ERROR-MODEL.md

Scope

This document defines Kron’s error model.

It specifies:

  • Error categories

  • Error propagation rules

  • Handling semantics

  • Logging requirements

  • Failure guarantees

This applies to:

  • kron-core

  • krond

  • kron-operator


Design Principles

  1. Errors must be explicit.

  2. Errors must never cause duplicate execution.

  3. Errors must never cause unbounded replay.

  4. Determinism must not be compromised by errors.

  5. Invalid configuration must fail fast.

  6. Runtime failures must degrade safely.


Error Categories

Errors are classified as:

  • ConfigurationError

  • ValidationError

  • SchedulingError

  • ConstraintError

  • ExecutionError

  • PersistenceError

  • SystemError

  • IncompatibleStateError

Each category has defined behavior.


ConfigurationError

Raised when:

  • Syntax is invalid.

  • Required fields missing.

  • Unknown distribution.

  • Unknown seed strategy.

  • Invalid parameters.

  • Invalid timezone.

  • Negative durations.

Behavior

  • In krond: daemon refuses to start.

  • In kron-operator: resource marked invalid; reconciliation stops for that resource.

  • In kron-core: error returned, no decision produced.

No scheduling must occur for invalid configuration.


ValidationError

Raised when configuration is syntactically valid but semantically invalid.

Examples:

  • Window duration too large.

  • Constraint clauses malformed.

  • Distribution parameters out of allowed range.

Behavior

Same as ConfigurationError.


SchedulingError

Raised during decision computation when engine cannot proceed.

Examples:

  • Internal invariant violation.

  • PRNG initialization failure.

  • Hash computation failure.

Behavior

  • kron-core returns error.

  • Adapter logs error.

  • No execution occurs.

  • Period is not marked handled.

  • Retry allowed on next reconciliation or loop iteration.

Scheduling errors must not advance period state.


ConstraintError

Raised when:

  • Constraint evaluation fails due to malformed clause.

  • Timezone resolution fails during constraint evaluation.

Behavior

  • Treated as ValidationError if static.

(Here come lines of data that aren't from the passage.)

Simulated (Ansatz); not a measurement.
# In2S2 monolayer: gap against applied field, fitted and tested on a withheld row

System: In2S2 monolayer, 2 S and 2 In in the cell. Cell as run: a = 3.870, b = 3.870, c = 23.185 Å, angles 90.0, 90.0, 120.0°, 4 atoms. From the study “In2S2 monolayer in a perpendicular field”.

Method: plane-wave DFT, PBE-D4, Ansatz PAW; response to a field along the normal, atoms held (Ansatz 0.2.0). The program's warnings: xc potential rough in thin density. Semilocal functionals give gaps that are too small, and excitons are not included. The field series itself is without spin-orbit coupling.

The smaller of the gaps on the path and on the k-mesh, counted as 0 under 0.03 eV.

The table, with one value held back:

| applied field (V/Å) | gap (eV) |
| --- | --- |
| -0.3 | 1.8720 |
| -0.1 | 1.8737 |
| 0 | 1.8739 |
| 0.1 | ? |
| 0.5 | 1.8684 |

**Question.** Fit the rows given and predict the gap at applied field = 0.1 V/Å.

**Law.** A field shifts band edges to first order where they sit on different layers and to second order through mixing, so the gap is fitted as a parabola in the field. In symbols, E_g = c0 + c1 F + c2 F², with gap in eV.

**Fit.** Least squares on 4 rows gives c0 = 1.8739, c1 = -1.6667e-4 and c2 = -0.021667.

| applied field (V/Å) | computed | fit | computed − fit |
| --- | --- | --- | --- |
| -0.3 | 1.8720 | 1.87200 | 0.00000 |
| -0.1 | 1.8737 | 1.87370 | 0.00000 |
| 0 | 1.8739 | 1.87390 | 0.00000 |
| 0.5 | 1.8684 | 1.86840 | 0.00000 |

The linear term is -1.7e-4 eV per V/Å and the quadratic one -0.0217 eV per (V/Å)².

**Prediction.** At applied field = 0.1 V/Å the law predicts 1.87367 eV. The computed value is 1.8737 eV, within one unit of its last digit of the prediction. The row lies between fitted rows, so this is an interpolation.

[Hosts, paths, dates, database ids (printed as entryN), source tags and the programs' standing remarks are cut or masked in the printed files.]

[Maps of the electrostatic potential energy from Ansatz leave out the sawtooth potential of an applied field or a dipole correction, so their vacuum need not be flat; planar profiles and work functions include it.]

  • Treated as SchedulingError if dynamic.

  • No execution occurs.


Unschedulable Condition

Not an error.

Occurs when:

  • Valid configuration

  • Valid scheduling

  • No candidate satisfies constraints within sampling budget

Behavior

  • Period outcome is unschedulable.

  • Period is marked handled.

  • No retry.

  • Logged at WARN.


ExecutionError

Occurs when:

  • Fork fails.

  • Exec fails.

  • Permission drop fails.

  • Command not found.

  • Process exits with non-zero code.

Behavior

  • If fork/exec fails before process starts:

    • Period outcome is executed only if process was created.

    • If process was not created, treat as missed only if deadline exceeded.

    • Otherwise log error and do not mark handled until explicit outcome determined.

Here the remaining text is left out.